There are a few TV shows I don't miss - my favourite right now is probably The Big Bang Theory, which is unusual for me because I don't normally go for sitcoms. But this one is just so funny. I used to love House but it's getting repetitive. Incidentally, both shows provide evidence for my theory that overtly atheistic characters on TV must be portrayed as either grumpy old men or weirdo nerds (viz. BeckerBones, Dexter)*. (Futuristic shows are the exception, where religion seems to fall by the wayside on a regular basis.)

One show I tried to watch was The Mentalist. It's about a guy who once earned a living by using his keen sense of observation to pose as a fake psychic, but now uses it to help solve crimes. (This premise has been copied a few times since, e.g. Lie to Me and Unforgettable, and is itself a rip-off of the awesome show Psych, which makes the occasional hilarious meta-reference to The Mentalist.)

From what little I saw of the show, I gather the main character Patrick Jane (Aussie Simon Baker) is another atheist. He's not a nerd, and certainly not a grumpy old man, but he is an eccentric weirdo. This is probably because his wife and child were murdered by a serial killer. And that's why I couldn't stick with the show, despite being in agreement with Jane over the redundancy of the term "fake psychic". But Jane's background is just too much. As a viewer I can't recover from it. I can't watch a character with that sort of torment in his past. I think it's because in this story, the hero can never win.

Anyway, in an early episode I remember he came up against a "psychic" who held seances to contact the dead. At the end of the show, she gently tells Jane that she's talked to his dead wife, who told her his daughter was never scared during the double murder, that she never woke up. I waited for Jane to tell the woman to shove it. Instead, he listened stony-faced and cried when she left the room.

Such a cop-out.

Today I happened to catch a more recent episode and I'm sorry to say the cop-outs continue. A woman consulted Jane ten years ago when she was trying to conceive. He used his "gift" to tell her she would have a son called Connor and it came true - she believes in his powers even when he confesses ten years later. She does finally accept that it was all a trick. He says (from memory), "Sorry about deceiving you." Instead of replying, "Yeah, well, I was eager to believe", she says "Oh, but you gave me hope!"

To rub salt in the wound, after Jane points out to his cop partner that he didn't give her hope, he sold her hope, the cop says "I think hope is worth it at any price."

How nice it would've been to hear Jane retort, "I think truth is worth it at any price."

Oh well. The episode guest-starred Kelli Williams, who I've liked ever since seeing her on Earth 2.

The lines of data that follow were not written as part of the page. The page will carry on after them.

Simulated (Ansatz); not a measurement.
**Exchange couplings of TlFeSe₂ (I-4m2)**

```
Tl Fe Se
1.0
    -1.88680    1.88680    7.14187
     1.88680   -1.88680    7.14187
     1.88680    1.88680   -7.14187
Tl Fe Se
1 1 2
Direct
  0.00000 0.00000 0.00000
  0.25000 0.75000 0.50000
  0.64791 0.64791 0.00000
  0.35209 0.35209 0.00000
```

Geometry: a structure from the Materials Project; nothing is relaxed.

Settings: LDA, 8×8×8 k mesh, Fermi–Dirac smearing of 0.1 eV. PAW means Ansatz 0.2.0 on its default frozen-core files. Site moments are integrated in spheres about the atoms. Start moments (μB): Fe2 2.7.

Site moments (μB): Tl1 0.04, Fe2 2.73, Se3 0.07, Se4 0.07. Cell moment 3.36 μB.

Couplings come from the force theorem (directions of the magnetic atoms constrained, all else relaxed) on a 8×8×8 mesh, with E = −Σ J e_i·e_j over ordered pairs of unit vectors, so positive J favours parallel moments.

*I've now found two examples of young, attractive TV atheists:
Dr Cameron from House (but she's kind of nerdy)
Britta from Community  (but she's kind of not always likable)

1 comment:

MCPlanck said...

You forgot Daniel and Sam on "Stargate." Daniel was portrayed as an egg-head and openly atheist; but Sam was the perfect woman. True, her atheism was never directly expressed, but there were a couple of classic scenes where people talked about religion and she gave them a blank stare.

Mainstream network TV always, always has the cop-out - they even did it on Becker. Their goal is to appeal to the lowest common denominator, and that means never telling the audience they're wrong. About anything.